U.S. Home Prices May Fall 11% This Year, Morgan Stanley Says
U.S. home prices will fall 6 percent to 11 percent this year, more than previously forecast, as mortgages become harder to obtain and distressed sales drive down values, according to Morgan Stanley. (MS)
Prices will have lost as much as 39 percent from their 2006 peak through the first half of 2012, according to measures such as the S&P/Case-Shiller index, analysts Oliver Chang in San Francisco and Vishwanath Tirupattur and James Egan in New York said today in a report. Morgan Stanley previously estimated values would drop 35 percent from the peak.
“We revised our outlook lower for two key reasons,” Chang wrote in an e-mail today. “First, home prices have fallen more than we expected since our last published forecast in early December 2010, and second, sales activity has remained weak, especially for mortgage-dependent transactions, which are needed to support the non-distressed market.”
Home values are dropping as foreclosures, which sell at a discount, undermine real estate prices. Distressed properties, including foreclosures and short sales, made up 40 percent of existing home purchases in March, the National Association of Realtors said April 20. Short sales occur when a lender agrees to sell for less than the mortgage balance.
The S&P/Case-Shiller index of 20 U.S. cities will probably show tomorrow that prices fell 3.3 percent in February from a year earlier, according to the median estimate of 23 analysts in a Bloomberg survey. The measure was down 32 percent in January from its July 2006 peak.
The Morgan Stanley forecast calls for a bigger drop than other projections. David Wyss and Beth Ann Bovino of Standard & Poor’s said April 8 that home prices will fall another 4 percent and bottom out in the second quarter of this year. The Case-Shiller index will decrease 5 percent this year and hit bottom by the third quarter, Celia Chen of Moody’s Analytics Inc. said in a March report.
“Our view is we’ll see a 5 percent drop in national home prices this year,” Michelle Meyer, a senior economist at Bank of America Merrill Lynch Global Research in New York, said during an April 20 interview on Bloomberg Television. “It could be larger. What dictates that forecast is the share of distressed properties.”
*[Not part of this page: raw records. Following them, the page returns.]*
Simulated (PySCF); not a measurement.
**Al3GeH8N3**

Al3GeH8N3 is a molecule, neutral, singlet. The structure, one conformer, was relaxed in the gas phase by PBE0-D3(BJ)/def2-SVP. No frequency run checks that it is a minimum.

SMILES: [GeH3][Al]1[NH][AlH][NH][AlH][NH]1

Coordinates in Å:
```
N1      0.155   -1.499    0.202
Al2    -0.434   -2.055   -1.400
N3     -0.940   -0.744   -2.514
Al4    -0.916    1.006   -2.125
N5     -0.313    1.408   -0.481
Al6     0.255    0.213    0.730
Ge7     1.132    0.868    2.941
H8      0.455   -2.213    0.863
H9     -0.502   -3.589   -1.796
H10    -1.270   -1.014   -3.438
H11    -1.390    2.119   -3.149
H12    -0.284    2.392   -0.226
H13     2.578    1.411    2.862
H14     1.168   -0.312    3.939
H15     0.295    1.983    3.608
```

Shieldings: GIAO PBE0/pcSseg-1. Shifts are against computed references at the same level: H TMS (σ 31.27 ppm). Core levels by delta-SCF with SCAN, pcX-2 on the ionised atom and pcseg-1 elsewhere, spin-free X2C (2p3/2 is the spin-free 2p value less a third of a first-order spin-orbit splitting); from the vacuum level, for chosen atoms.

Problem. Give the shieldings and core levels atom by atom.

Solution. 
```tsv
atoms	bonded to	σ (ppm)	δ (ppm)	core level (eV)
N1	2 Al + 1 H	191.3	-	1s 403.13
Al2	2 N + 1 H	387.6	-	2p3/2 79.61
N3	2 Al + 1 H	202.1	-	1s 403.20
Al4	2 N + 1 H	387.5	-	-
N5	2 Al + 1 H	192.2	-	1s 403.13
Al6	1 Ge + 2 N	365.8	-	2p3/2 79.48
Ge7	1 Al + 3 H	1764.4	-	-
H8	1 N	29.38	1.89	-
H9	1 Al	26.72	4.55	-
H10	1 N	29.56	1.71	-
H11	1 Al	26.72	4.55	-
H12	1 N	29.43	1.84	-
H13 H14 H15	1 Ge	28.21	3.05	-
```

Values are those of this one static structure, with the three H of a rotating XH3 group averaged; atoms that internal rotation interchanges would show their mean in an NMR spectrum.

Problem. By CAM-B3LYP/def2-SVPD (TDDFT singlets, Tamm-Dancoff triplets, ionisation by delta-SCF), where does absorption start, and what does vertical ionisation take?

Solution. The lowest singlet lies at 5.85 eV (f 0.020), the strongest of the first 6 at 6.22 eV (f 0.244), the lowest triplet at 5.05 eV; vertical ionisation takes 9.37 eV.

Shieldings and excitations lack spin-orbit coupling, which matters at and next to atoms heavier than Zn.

Uncertainty about home-financing and foreclosure regulations are also weighing on values, the Morgan Stanley analysts said. Lenders are tightening standards in the face of proposals to reform Fannie Mae (FNMA) and Freddie Mac; requirements under Dodd-Frank legislation that they retain a percentage of mortgages; and negotiations with state attorneys general to settle foreclosure disputes, according to the report.